Revit: Everything that MEP Contractors, Engineers and Detailers should know
AutoCAD for drafting and creating basic geometry, and Revit for creating geometry enriched with real-life information, supporting the ‘i’ in BIM
Revit and AutoCAD, both are the star products of Autodesk and popular CAD platforms across the construction industry. AutoCAD is extensively used for creating basic geometry, whereas Revit is leveraged for creating geometry enriched with real-life information for supporting the “I” in BIM.
AutoCAD and Revit, if compared, have several differences, and may be that is the reason why organizations use both of them for different purposes. For years together, Revit has been the design platform of choice for architects and engineers. But, though Revit has a very rich history in architecture; increasing number of MEP contractors, engineers and detailers have swiftly moved to the platform in last few years.
Let’s understand the reasons why Revit is different from AutoCAD, is it really better, and how does it support changing workflows in construction?
Revit stability to work side-by side
We all know that evolving needs of end users, the urge to become cost effective and attaining process efficiency is actively changing the game of construction. To attain all these, it has become more than mandatory for architects, engineers and contractors to work side by side. Revit prominently offers the kind of stability required for this pattern of working.
Revit is developed especially to manage graphically intense 3D models.
A single Revit model can contain minutest architecture, engineering, MEP detailing, schedules, spool and fabrication information. Upon further development/change in the model; existing spools, schedules and everything else gets automatically updated by Revit without requiring user intervention.
AutoCAD was developed as 2D line drawings software.
A single AutoCAD file may contain details of ductwork on a 2D background in wireframe, whereas material schedules and spools would be available in a separate file altogether. So the slightest change in the drawing, would lead to mandatory remaking of schedules and spools. AutoCAD does not give any notification about a spool or schedule being outdated.
Nothing wrong, if we say that Revit offers far more stability to handle humongous 3D models and also facilitates ever evolving workflow of construction projects.
Shrinking deadlines and compressing budgets have changed the linear processes that started with architect completing the design to pass it on to the engineering team, and the resultant output is then handed over to the contractor to begin the construction.

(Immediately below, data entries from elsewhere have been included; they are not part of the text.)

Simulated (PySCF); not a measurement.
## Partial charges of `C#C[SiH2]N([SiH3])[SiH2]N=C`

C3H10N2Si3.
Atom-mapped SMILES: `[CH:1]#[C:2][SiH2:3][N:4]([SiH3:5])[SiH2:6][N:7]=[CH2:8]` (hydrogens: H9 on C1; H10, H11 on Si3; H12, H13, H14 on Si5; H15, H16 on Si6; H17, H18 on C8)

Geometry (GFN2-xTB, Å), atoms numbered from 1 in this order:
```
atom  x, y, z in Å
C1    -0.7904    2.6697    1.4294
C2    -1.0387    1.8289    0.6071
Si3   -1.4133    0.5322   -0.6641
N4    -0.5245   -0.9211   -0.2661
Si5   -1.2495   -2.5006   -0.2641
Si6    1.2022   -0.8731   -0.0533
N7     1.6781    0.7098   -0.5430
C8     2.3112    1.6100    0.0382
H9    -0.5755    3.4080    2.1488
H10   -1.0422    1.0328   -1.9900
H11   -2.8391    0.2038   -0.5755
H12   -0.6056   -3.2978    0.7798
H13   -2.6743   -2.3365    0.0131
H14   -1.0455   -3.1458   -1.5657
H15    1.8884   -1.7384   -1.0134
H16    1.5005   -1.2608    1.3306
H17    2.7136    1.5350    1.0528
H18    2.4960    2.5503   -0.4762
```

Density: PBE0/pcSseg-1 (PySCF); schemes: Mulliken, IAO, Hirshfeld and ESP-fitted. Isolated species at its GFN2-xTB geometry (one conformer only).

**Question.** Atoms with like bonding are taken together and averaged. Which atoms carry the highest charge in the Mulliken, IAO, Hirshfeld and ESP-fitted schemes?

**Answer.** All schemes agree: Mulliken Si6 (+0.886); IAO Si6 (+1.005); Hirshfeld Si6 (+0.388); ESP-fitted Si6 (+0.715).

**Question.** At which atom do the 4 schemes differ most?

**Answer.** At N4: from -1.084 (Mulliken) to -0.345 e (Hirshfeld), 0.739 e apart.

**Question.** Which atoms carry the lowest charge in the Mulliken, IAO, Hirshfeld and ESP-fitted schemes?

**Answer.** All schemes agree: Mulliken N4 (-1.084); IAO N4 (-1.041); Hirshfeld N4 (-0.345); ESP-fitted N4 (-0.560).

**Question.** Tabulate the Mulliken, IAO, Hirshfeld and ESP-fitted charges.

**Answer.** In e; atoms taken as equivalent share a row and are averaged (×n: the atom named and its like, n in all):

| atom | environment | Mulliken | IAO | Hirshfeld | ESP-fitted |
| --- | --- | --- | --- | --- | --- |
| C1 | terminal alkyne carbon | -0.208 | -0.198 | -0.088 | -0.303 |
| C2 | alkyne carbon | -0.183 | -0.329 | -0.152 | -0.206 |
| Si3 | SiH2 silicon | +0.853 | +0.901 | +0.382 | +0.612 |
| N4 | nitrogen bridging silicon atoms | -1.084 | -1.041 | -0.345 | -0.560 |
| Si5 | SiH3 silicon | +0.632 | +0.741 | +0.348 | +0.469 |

But this no more is the reality in this age of shrinking budgets and project timelines. Today, what architects, engineers and contractors desire of is their involvement in the project at the earliest possible point. As in on a project site, you can find a duct contractor installing ducts while the piping contractor is installing pipes at the same time. An ideal scenario is where different contractors are allowed to work together in the same model, which calls for work-sharing.
Revit offers the work-sharing function which empowers users to open and work in the same model at the same time, through a local network or even via the cloud. It propels a situation where on one hand where architects are completing the overall design of the building, the engineers can kick start designing the MEP systems for some of the floors, and contractors start detailing the mechanical room.
Floor Information Modeling to Building Information Modeling
BIM (Building Information Modeling) contains functional components that provide data/information not only about the size; but also the capabilities of these functional components upon getting connected as a system. Revit lends itself for BIM. Revit platform looks at building elements as parts of a complete building including views of floors and systems, permits, prefab and functional sheets, different rooms, and schedules with materials and equipment.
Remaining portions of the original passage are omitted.